For example, bgen v1.2 format has worked well for the PLCO “Atlas” project, but will likely
need to be replaced or augmented in the future.
Most of the project’s pipelines live in a dedicated subdirectory of the appropriate name. They are
called from a dedicated rule in the top-level Makefile, and dispatch themselves based on variables
they import from Makefile.config. This process can be repeated for other necessary backend pipelines.
Note that, in particular for later pipelines operating on ancestry-split data, there needs to be
the capacity to dynamically restrict the DAG to combinations of platform and ancestry that exist
in the actual data, not just the full enumeration of platform and ancestry combinations. The make
pipelines do this by assuming upstream pipelines run to completion and detecting whatever output files
happen to be present from those pipelines, and working from there. Other languages have more elegant
support for this kind of DAG restriction. Just make sure you do it: there is never any guarantee
that any particular input combination will be present, and in fact for many ancestries given US sampling
criteria, it’s almost guaranteed they will be absent.
Extension to Other Languages¶
No one will want to write any further pipelines in make. However, it should be reasonably
straightforward to create modules in other languages. Make sure the modules conform to the above
interface specification, or possibly modify it while maintaining back compatibility.
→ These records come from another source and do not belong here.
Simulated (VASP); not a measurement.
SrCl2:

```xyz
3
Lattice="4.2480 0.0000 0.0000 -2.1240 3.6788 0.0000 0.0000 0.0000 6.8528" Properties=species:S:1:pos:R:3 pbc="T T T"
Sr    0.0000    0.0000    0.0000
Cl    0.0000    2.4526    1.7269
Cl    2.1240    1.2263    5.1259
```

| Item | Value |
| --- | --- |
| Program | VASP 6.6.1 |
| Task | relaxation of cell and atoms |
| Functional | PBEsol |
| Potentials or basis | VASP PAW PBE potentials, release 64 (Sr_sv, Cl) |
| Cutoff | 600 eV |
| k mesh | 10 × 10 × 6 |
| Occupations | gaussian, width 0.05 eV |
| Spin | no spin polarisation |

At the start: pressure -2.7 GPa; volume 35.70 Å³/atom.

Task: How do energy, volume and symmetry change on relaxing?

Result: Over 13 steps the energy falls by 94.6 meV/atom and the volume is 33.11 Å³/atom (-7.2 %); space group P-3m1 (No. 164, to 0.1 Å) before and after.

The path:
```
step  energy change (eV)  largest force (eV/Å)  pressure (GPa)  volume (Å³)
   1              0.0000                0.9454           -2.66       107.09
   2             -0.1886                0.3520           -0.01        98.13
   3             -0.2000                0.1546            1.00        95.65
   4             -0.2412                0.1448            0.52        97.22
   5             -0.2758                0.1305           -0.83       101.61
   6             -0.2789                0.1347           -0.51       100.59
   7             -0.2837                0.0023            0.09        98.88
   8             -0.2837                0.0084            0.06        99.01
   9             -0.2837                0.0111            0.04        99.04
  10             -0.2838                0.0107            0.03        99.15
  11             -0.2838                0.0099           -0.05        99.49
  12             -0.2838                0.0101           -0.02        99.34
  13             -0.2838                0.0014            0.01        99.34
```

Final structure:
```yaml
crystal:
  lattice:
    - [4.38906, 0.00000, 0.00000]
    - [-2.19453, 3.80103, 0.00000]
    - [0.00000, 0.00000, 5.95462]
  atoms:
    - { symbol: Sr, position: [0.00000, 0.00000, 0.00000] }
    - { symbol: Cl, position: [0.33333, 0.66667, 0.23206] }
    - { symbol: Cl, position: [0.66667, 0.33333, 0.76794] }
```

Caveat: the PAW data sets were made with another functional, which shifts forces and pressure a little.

The only major issue comes up around job dispatch. You can write a snakemake call into
the top-level Makefile dispatcher; however, that will not straightforwardly handle process
monitoring in the way recursive make usually does, and it loses out on a bunch of snakemake’s
convenient features.
The best solution then should be to create a language-specific dispatcher that handles module calls
within the language of the module. So, write a top-level Snakefile that covers snakemake analysis
modules. As ever, care must be taken to be sure upstream pipelines have run to completion before analysis.
However, the way the make pipelines are structured, that’s the case regardless, so the added
burden should be minimal.